Performance reviews enable managers and employees to align on achievements, career growth, and areas of improvement. We cover how to prepare for and conduct a review, offer example language and a helpful template, and discuss ways to simplify the process with technology. 

Table of contents
  1. What Is an Employee Performance Review? 
  2. Types of Performance Reviews
  3. Who Runs an Employee Performance Review?
  4. Why Are Performance Reviews Important?
  5. How to Conduct an Effective Employee Performance Review
  6. Employee Performance Review Examples: Focus Areas and Questions
  7. Employee Performance Review Sample Template
  8. How to Prepare to Conduct a Performance Review
  9. How Performance Management Software Can Help
  10. Conclusion
  11. FAQs

As a leader or HR professional, you’re responsible for ensuring a robust performance review process that helps employees receive feedback, set and achieve goals, and develop their careers. Without performance reviews, employees lack clarity about their performance and miss out on opportunities to improve. 

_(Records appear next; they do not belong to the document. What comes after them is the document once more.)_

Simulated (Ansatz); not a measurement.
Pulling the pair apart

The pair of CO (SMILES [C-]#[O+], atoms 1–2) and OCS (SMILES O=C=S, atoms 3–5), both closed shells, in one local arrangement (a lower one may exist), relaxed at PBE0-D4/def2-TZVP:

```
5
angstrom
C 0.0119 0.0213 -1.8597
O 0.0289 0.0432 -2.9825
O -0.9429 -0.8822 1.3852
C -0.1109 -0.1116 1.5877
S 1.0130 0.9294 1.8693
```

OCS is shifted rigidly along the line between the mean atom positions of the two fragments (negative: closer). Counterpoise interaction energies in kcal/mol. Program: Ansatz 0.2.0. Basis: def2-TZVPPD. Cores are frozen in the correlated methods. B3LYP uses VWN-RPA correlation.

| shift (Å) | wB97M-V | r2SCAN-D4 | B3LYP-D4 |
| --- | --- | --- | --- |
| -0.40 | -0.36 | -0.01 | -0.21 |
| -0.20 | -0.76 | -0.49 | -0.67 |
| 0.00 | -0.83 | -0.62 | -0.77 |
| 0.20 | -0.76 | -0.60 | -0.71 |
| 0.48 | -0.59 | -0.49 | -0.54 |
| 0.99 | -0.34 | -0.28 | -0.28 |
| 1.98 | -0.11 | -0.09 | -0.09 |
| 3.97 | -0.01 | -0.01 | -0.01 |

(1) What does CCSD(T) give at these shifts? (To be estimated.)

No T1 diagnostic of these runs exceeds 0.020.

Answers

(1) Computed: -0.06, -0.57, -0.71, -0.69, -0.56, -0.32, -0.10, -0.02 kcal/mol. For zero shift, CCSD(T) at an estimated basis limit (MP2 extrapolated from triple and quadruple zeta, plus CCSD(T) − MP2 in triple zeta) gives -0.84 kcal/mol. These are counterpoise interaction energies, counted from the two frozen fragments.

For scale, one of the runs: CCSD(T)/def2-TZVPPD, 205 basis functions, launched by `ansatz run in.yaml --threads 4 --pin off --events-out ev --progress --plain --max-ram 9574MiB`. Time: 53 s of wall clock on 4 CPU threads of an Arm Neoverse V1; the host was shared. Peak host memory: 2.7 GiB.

Holding regular performance reviews can help you and your employees stay aligned, but where do you start? This guide covers everything you need to build, manage, and document your performance review process. We also include a handy free template and explain how to simplify the process with performance management software. Let’s dive in.

Key Takeaways

  • Performance reviews enable leaders and employees to align on worker performance, achievements, and goals. You can conduct them monthly, quarterly, or annually.
  • Conduct an effective review by staying positive, offering specific examples of good or poor performance, and being honest, transparent, and mindful of your language. 
  • You should also provide regular feedback and meet face-to-face for performance reviews when possible.
  • Prepare for reviews by getting clear on objectives and performance data, being ready for curveballs, and carving out time in your calendar.
  • Performance management apps like Connecteam can help you document and exchange feedback with employees, track workers’ milestones, and share information.

What Is an Employee Performance Review? 

An employee performance review is the process in which leaders assess an employee’s performance and provide formal feedback and guidance. 

A typical performance review comprises the employee’s self-review, manager feedback on successes and areas of improvement, an overall performance rating, and goal setting. 

While managers should provide consistent feedback to employees as it comes up, a performance review offers dedicated time and space to exchange feedback and work together to set goals and growth areas.

By setting aside specific time to discuss performance, achievements, and goals, you ensure your employees feel you’re dedicated to their growth and success.

Types of Performance Reviews

While there are a few types of performance reviews, it’s important to decide on a structure and frequency level and stick with it for all employees. 


If you want a frequent touchpoint with your employees, a monthly review lets you provide formal feedback more often, giving your employees a chance to continuously improve. One way to structure these is with a 30-60-90 structure, wherein you agree on goals to achieve by 30, 60, and 90 days out

However, monthly performance appraisals can be time-consuming. With frequent evaluations and feedback sessions, it can feel like you’re always working on performance appraisals, which can be stressful. Such frequent reviews can also lead to employees focusing more on short-term goals than long-term growth.

💡 Pro Tip:

Dedicated employee evaluation software like Connecteam, can help you identify top performers, keep employee performance records, and make giving frequent and meaningful feedback easy and engaging.


A quarterly evaluation has the benefit of being less time-consuming, as it takes place only 4 times a year, while still providing frequent feedback. Gathering feedback over the course of a quarter allows for a more comprehensive review and a focus on longer-term, strategic goals. 

On the other hand, with a quarterly cycle, your feedback to employees may be delayed. This can hinder improvements. Workers also have to wait longer for formal positive recognition. 

Annual or semi-annual

For a more comprehensive assessment, many companies choose an annual or semi-annual (meaning twice yearly) performance review. This allows a longer-term evaluation of an employee’s work and more in-depth goal-setting and career growth planning. It also reduces administrative burden, as reviews take place only once or twice a year. 

However, with less frequent formal feedback, course corrections or performance improvements may take longer.

💡 Pro Tip:

Consider using multiple review types in conjunction, like holding annual performance appraisals with monthly check-ins. Ensure you provide regular feedback between sessions so employees aren’t surprised at review time.

Who Runs an Employee Performance Review?

Typically, managers run performance reviews with support from HR or other leadership. 

As a manager, you know your employees’ work best. Plus, an employee’s relationship with you is likely stronger than with HR or your boss. In most companies, once there’s a documented performance review process, it’s overseen by the HR department.

Why Are Performance Reviews Important?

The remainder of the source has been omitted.